China’s Ministry of Industry and Information Technology announced that it expected gold consumption in the country would be running at more than double national gold production by the end of 2015, more than double Chinese gold consumption forecast for 2012.
According to the MIIT statement, domestic demand is set to surpass 1000 tons by the end of 2015. It said this would ‘widen the fundamental market shortage’ and noted that the shortage of supply will persist in the coming few years as domestic gold supply ‘might only reach 450 tons by that time.’
Official Gold Policy
The ministry promised: ‘In order to strengthen the gold industry the government will increase gold mine investment, speed up industry consolidation and international cooperation. It also said it would “develop gold trading platforms and investment variety (presumably meaning ETFs).
“With regard to acceleration of industry consolidation, the government aims to lower the number of gold producers in the country to 600 companies by the end of 2015 from the current 700. And, the top 10 gold producers could be responsible for 260 tons of total output, up from 100 tons, by the end of 2015.”
ArabianMoney readers will not be too surprised to hear that China now has big plans for gold. Only recently we published the thoughts of “Mr. Gold” Jim Sinclair who forecasts $3,500 an ounce gold and higher is coming on the back of Chinese demand (click here).

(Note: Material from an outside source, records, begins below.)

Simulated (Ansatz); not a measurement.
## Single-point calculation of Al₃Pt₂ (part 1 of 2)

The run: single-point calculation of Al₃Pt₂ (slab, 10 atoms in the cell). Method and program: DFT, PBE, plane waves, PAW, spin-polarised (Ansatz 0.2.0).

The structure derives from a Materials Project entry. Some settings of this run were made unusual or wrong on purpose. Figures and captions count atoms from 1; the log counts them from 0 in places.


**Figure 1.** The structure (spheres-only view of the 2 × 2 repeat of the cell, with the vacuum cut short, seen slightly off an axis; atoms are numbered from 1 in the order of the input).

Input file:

China is looking to diversify its assets away from the US dollar and to protect its national savings against devaluation and inflation by investing in one currency that no central bank can print. Ironically the nation faces quite a challenge in achieving this because it cannot raise gold output anything like as fast as it would like.
The impact of Chinese demand for an additional 500 tons of gold per annum on the gold market will be enormous. This is more than all the gold bought by the global central banks last year.
Mr. Sinclair knows what he is talking about in predicting very much higher gold prices from the current stalemate in the gold market. This is about long-term global macro trends that have little to do with day-to-day market trading.
The big picture is still hugely gold positive and now the Chinese are jumping on the bandwagon. Investors do you need more than that?